MNDY — monday.com Ltd.

NASDAQ


Q1 2026 Earnings Call Summary

May 11, 2026

Summary of monday.com Q1 2026 Earnings Call

1. Key Financial Results and Metrics

  • Revenue: $351 million, up 24% year-over-year.
  • Operating Profit: $49 million, an increase from $40.8 million in Q1 2025.
  • Net Income: $56 million, compared to $58.4 million in the prior year.
  • Adjusted Free Cash Flow: $102.8 million, with a margin of 29%.
  • Gross Margin: 89%, slightly down from 90% year-over-year.
  • Net Dollar Retention (NDR): 110% in Q1, with expectations for a slight decline by year-end.
  • Employee Headcount: 3,211, with a flat outlook for the remainder of FY 2026.

2. Strategic Updates and Business Highlights

  • AI Integration: Approximately 10% of new ARR in Q1 was driven by AI products, with expectations for growth as AI offerings mature.
  • New Pricing Model: Introduction of a "seats plus credits" pricing structure aimed at aligning costs with AI usage, allowing for consumption-based billing.
  • Acquisition of One AI: Enhances monday.com’s capabilities with native voice functionalities.
  • Enterprise Growth: 42% of ARR now comes from customers with over $50,000 in ARR, with a record number of new customers exceeding $500,000 in ARR.

3. Forward Guidance and Outlook

  • Q2 Revenue Guidance: Expected between $354 million and $356 million, representing 18% to 19% year-over-year growth.
  • Full Year 2026 Revenue Guidance: Projected between $1.466 billion and $1.475 billion, indicating 19% to 20% growth.
  • Operating Income Guidance: For the full year, expected to be between $185 million and $191 million, with an operating margin around 13%.

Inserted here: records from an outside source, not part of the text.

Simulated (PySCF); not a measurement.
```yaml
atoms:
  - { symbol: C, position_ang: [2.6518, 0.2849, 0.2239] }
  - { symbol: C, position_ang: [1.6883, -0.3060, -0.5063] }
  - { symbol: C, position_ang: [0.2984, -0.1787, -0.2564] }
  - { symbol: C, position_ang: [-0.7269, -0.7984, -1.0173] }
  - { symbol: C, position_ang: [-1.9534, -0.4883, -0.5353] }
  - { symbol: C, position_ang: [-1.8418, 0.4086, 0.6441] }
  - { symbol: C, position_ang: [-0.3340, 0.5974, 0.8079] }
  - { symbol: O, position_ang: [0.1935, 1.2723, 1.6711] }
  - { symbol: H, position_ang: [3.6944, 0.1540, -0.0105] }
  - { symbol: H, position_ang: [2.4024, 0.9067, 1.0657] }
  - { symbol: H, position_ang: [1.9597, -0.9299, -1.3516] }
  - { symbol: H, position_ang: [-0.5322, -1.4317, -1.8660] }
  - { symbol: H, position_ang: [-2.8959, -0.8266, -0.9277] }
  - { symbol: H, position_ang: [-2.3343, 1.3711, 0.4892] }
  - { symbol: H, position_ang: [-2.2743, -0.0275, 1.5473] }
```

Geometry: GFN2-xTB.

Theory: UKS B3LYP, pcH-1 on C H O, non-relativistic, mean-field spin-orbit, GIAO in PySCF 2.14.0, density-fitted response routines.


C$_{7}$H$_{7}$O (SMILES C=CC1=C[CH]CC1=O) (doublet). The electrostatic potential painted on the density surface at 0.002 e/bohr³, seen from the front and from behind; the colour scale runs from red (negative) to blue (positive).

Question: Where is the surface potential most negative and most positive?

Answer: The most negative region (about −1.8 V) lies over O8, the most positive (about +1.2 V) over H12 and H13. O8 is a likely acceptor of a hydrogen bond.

4. Bad News, Challenges, or Points of Concern

  • NDR Outlook: While gross retention is at historical highs, a slight decline in NDR is anticipated due to lapping previous pricing actions.
  • FX Impact: Approximately 190 basis points negative impact on operating margin due to currency fluctuations, particularly from the appreciation of the Israeli shekel.
  • Top of Funnel Demand: Remains soft, with cautious management of performance marketing.
  • AI Costs: Increased computing costs related to AI may pressure gross margins, which are expected to stabilize in the mid-80s.

5. Notable Q&A Insights

  • Customer Reception to New Pricing: Customers are seeking transparency and control over AI credit usage, which is being integrated into the platform.
  • Performance Marketing Shift: The transition to targeting upmarket customers is ongoing, with expectations for improved performance in the future.
  • Adoption of AI Products: Current revenue from AI does not yet include contributions from newly released agent products, indicating potential for future growth.
  • Enterprise Customer Migration: Existing customers will have the option to opt into the new pricing model without significant disruption.

Overall, monday.com reported a solid start to 2026, driven by strong revenue growth and strategic shifts towards AI integration, despite facing some challenges related to currency fluctuations and market demand.